Biblical Inerrancy and the Double-Revelation Theory -- By: John C. Whitcomb, Jr.

Journal: Grace Journal
Volume: GJ 04:1 (Winter 1963)
Article: Biblical Inerrancy and the Double-Revelation Theory
Author: John C. Whitcomb, Jr.


Biblical Inerrancy and the Double-Revelation Theory

John C. Whitcomb, Jr.

Professor of Old Testament
Grace Theological Seminary

[This paper is an expanded revision of a presidential address given at the Seventh General Meeting of the Midwestern Section of the Evangelical Theological Society, May 4, 1962, at Moody Bible Institute, Chicago, Illinois.]

Judging from the number of recent controversies in evangelical circles concerning the full implications of the doctrine that the Bible is divinely and verbally inspired and thus inerrant in the autographs, there seems to be little likelihood that Christians who hold to this crucially important teaching of Scripture are about to enter upon a period of triumphant and undisturbed peace and acceptance in the Protestant world.
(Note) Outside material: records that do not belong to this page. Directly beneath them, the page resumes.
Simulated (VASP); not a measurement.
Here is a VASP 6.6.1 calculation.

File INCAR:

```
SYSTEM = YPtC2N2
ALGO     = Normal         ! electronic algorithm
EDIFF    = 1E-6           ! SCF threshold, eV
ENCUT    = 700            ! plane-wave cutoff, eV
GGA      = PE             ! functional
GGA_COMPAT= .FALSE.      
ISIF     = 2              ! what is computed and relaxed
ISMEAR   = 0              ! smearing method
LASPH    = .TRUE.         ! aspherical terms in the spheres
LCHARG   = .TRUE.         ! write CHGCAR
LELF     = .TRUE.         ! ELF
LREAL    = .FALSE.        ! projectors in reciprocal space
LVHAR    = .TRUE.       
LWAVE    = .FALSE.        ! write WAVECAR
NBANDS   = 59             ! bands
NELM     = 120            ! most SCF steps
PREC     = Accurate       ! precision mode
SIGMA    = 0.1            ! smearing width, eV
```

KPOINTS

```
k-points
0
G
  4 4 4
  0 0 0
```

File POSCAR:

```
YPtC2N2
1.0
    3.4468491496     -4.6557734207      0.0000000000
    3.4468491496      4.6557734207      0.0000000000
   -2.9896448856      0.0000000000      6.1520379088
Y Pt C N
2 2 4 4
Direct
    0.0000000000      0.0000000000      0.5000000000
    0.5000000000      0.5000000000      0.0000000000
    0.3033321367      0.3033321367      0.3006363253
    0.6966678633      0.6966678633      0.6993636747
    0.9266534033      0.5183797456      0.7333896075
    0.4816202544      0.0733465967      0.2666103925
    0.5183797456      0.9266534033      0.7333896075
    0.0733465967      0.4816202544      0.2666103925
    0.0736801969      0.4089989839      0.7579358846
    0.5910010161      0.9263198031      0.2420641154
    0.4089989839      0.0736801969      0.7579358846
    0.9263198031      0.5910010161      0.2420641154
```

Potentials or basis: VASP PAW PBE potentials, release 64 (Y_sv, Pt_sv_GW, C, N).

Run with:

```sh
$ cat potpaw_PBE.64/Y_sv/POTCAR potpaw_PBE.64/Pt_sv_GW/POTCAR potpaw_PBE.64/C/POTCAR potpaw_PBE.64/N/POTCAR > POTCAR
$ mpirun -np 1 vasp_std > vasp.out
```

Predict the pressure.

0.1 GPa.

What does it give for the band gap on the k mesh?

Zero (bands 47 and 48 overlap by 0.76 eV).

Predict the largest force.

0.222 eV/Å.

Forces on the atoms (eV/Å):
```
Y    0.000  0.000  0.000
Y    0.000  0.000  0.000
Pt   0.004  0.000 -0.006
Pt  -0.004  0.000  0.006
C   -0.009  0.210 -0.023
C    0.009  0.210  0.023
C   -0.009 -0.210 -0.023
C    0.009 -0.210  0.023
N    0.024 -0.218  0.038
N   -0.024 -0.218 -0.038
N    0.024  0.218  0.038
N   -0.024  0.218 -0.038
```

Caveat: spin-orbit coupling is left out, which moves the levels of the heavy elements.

For example, it has recently been asserted that the very possibility of a verbally inerrant revelation has been rendered untenable by studies in the field of linguistics.1 Others are claiming that the Bible contains historical errors which can be explained on the basis of inspired and therefore accurate quotations from non-inspired and erroneous sources.2 Along with this comes the suggestion that verbal inspiration extends only to those “basic” matters which God intended to convey to man, and not to mere “peripheral” matters.3 We are also being told that a true understanding of the nature of Biblical inspiration must be attained through an inductive study of the actual phenomena of Scripture rather than by a deduction from Biblical proof-texts on inspiration.4 Thus, many evangelical Christians have been led to believe that verbal inspiration is merely a human theory about the Bible, and therefore is neither essential to true Christianity nor legitimate as a standard and test of orthodoxy.5

The fact that such viewpoints have been publicized recently by scholars who claim to be evangelical should be profoundly disturbing to those who accept by faith the Bible’s clear testimony to its own verbal inerrancy (cf. Prov 30:5–6; 2 Tim 3:16; 2 Pet 1:19–21; John 10:34; Matt 5:18). Nevertheless, it is not our purpose in this paper to deal with any of the above-mentioned views, for we believe that they have already been adequately refuted by competent evangelical theologians.